A piggy bank with a glass jar filled with money in it

Get ahead of holiday debt with a financial detox

With just over a month to go before year-end holidays, many South Africans are feeling the pressure to plan their festive finances. After all, the holidays can bring joy, but they can also bring debt.

According to Wonga’s Annual Summer Spending Survey, holiday spending in South Africa was set to reach a staggering R224 billion last year. Food and beverages alone made up over a third of this budget, with 33% going toward these expenses.

Director and head of legal at MiLaw Legal, Rynhardt de Lange, warns that, as December approaches, most people aren’t financially prepared to tackle holiday spending.

“Only 37% of South Africans had savings set aside for the festive season last year, as per the Wonga Summer Spending Survey, and this was down from 40% in 2022. Instead, many relied on anticipated year-end bonuses (44%) or turning to credit cards and loans, which saw an increase from 27% to 32% last year,” he shares.

“Moreover, the NIQ Holiday Outlook Report highlighted that 42% of South African consumers felt financially worse off than they did a year ago. This reliance on credit can lead to starting January with a hefty dose of ‘holiday debt hangover’.”
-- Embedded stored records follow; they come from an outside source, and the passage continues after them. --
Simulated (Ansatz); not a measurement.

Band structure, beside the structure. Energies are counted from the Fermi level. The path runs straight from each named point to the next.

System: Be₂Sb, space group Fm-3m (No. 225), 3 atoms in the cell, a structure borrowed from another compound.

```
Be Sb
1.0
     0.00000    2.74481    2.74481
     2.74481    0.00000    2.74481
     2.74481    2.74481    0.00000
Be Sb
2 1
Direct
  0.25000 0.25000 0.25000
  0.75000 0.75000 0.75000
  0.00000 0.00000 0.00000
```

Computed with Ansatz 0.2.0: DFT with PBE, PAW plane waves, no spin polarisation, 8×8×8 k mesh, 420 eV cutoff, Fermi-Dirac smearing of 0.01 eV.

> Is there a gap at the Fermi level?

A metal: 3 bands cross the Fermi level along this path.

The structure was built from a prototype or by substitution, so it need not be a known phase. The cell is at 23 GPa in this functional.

To avoid a repeat of past years, consider a ‘financial detox’ approach: a last-minute, targeted strategy to keep spending in check while still enjoying the festivities.

Take on a financial detox challenge

Similar to a health cleanse, a financial detox focuses on small, achievable steps that can quickly impact spending habits.

Here are a few simple yet effective approaches:

  • No-spend November: Set a goal to cut out any non-essential spending. Limit eating out, put off impulse buys, and get creative with meals and entertainment at home. This can free up cash you’ll need in December.
  • Subscription purge: Review your monthly subscriptions and cancel the ones you don’t use or which can wait until January. Streaming services, gym memberships or other recurring expenses add up over the month, and these small adjustments can lead to big savings.
  • Cash-only weeks: Limit yourself to a weekly cash allowance for essentials like groceries. This simple switch keeps spending tangible and helps avoid overdoing it with a credit card.

De Lange cautions that while it’s tempting to cut out all extras, drastic measures often backfire. Instead, manageable habits can ease financial strain without feeling restrictive.

“Weekly budget check-ins are a great way to start: Monitor spending weekly and set mini-goals like capping takeaways or establishing a small daily savings target. These minor adjustments can build into meaningful savings over a month.

“If you do go over budget, a post-holiday spending detox in January can help get finances back on track. Begin with a no-spend week by using what you already have at home, whether it’s food from your pantry or low-cost entertainment options. In the second week, focus on paying down credit balances, even if it’s just the minimum payment.

“By week three, prioritise critical expenses like rent or utilities to ensure you have the essentials covered.

Finally, in week four, reassess your budget and create a ‘needs versus wants’ list to keep spending in check until February. These small steps can help rebalance your finances and ease any holiday debt strain,” concludes De Lange.